When you stay with us at Ash Street Inn, you are staying in a historic Victorian bed & breakfast directly connected to the golden age of the New England textile mill industry of which Manchester, New Hampshire was a major contributor. While there are several Manchesters in New England, only one can claim to be named because it was intended to rival the manufacturing behemoth of the time, Manchester, England. That, of course, is the Queen City of NH.

Around 1850, a Prussian scientist named Abraham Olzendam, specializing in fabric dyeing, came to New England and worked his way through the mills in Massachusetts before settling in Manchester, NH. Here he eventually purchased a hosiery manufacturing company in the Mechanic’s Row section of the Millyard.

As his business expanded, he was able to build a mansion at 198 Pearl St. In 1885, he had a Victorian Queen Anne style house built across the street and gave it to his son Gustavus as a wedding present.

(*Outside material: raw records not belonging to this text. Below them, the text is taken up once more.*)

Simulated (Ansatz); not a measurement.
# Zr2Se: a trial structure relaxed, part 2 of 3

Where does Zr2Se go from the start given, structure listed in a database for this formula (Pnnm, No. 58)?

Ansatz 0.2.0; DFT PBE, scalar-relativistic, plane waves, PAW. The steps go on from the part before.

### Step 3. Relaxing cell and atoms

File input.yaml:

That house, located at 118 Ash St, is now our bed and breakfast, Ash Street Inn. Many original details can still be seen at our inn, such as the colorful stained glass windows throughout the house, the original tiling of the mantels around the fireplaces or even the original swinging door which used to lead to the butler’s pantry.

As you stroll through our neighborhood, you can still see many of original houses of that era and while sitting on our porch you can enjoy the beautiful view of the historic, Victorian Ash Street School, built in a second French empire style.